These two tenants are equivalent to the trading and clearing databases, achieving full isolation of resources and permissions. The tenants exchange data also by using a DBlink. In addition, OceanBase Database uses a similar authentication method, requiring a username and its password.
Scenario 2: Read/write splitting.
We first need to introduce several OceanBase components and features, starting with OceanBase Database Proxy (ODP).
ODP is a proxy server service dedicated for OceanBase Database. OceanBase Database stores replicas of user data on multiple OBServer nodes. When ODP receives an SQL statement from a user, ODP forwards the statement to the optimal OBServer node and returns the execution result to the user.
From the official documentation, one of ODP's critical purposes is forwarding SQL statements to the optimal OBServer node. As the first essential component for implementing read/write splitting, ODP separates requests at the statement level.
Furthermore, OceanBase Database supports weak-consistency reads - a feature we can leverage to obviate the need for SQL queries to read the latest data. By combining this with the multi-replica feature, OceanBase Database separately stores replicas for data writes and those for data reads. By configuring the obproxy_read_consistency
and proxy_route_policy
parameters, we can prioritize the use of follower replicas for user SQL queries.
However, it's important to note that data synchronization between replicas inevitably involves latency. Data queries also introduce latency, which is at the level of milliseconds according to the official documentation. Given the feedback of their users, such latency is generally acceptable. Of course, to meet the needs of institutional or high-frequency trading clients requiring extremely low latency, we can allocate dedicated resources to support strong-consistency reads.
Now, let’s talk about the regulatory requirements for geo-disaster recovery.
As someone who regularly consults regulatory requirements, I've observed a clear trend in recent years. Regulatory expectations for system availability are continuously increasing, gradually transitioning from the earlier three IDCs across two regions mode towards architectures with multiple active IDCs, which are precisely what OceanBase Database can do best as a cloud-native distributed system. We can create multiple zones to host physical IDCs at different locations, which is a proven strategy. Let me outline a basic plan for the deployment mode of three IDCs across two regions:
-
Zone 1 hosts the primary production IDC, and is connected to the Shanghai Stock Exchange (SSE) and the Shenzhen Stock Exchange (SZSE). It supports trading operations and customer queries, and serves as a disaster recovery center for CSDC.
-
Zone 2 is deployed in the same region as Zone 1. It is capable of handling the same business load as Zone 1. This way, this solution provides two active IDCs.
-
Zone 3 hosts the remote disaster recovery IDC. It is connected to CSDC and serves as a backup for Zone 1.
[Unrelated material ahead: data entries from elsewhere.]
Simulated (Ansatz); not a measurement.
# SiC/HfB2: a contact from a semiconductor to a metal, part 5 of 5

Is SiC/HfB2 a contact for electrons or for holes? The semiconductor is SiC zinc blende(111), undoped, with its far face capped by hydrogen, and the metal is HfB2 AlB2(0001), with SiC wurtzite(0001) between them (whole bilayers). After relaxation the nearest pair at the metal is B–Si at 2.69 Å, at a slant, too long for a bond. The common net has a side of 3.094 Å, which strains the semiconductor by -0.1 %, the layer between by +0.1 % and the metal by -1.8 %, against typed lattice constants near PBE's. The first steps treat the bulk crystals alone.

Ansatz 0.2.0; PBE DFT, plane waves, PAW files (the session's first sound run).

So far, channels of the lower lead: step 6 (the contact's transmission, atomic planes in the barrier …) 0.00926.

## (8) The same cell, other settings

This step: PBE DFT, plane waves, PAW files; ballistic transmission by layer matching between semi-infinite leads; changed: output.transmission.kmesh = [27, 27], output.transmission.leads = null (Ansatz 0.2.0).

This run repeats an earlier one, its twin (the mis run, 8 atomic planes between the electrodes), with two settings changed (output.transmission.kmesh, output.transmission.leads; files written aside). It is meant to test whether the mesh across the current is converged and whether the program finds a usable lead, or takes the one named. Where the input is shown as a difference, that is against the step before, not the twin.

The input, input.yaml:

Benefits of the OceanBase-based Solution
Now, let me design a comprehensive substitute solution that meets all aforementioned three business needs. Here is the architecture.
-
The ODP layer serves as the access point of business systems, provides load balancing capabilities, and forwards SQL requests.
-
Tenant A handles trading requests and data queries in place of the primary trading database.
-
Tenant B handles day-end clearing tasks in place of the primary clearing database. Still, the two tenants exchange data by using a DBLink.
-
Zone 1, replacing the primary production IDC, now hosts the active IDC 1. It stores the leader replicas P1 and P2 (blue) of Tenant A, follower replicas P3 and P4 (white) of Tenant A, and follower replicas of Tenant B.
-
Zone 2, replacing the disaster recovery IDC, now hosts the active IDC 2 in the same region. It stores the leader replicas P3 and P4 (in blue) of Tenant A, follower replicas P1 and P2 (in white) of Tenant A, and follower replicas of Tenant B.
-
Zone 3, replacing the remote disaster recovery IDC, maintains its original role. It stores the leader replicas P1 and P2 (in blue) of Tenant B, and follower replicas P1, P2, P3, and P4 (in white) of Tenant A.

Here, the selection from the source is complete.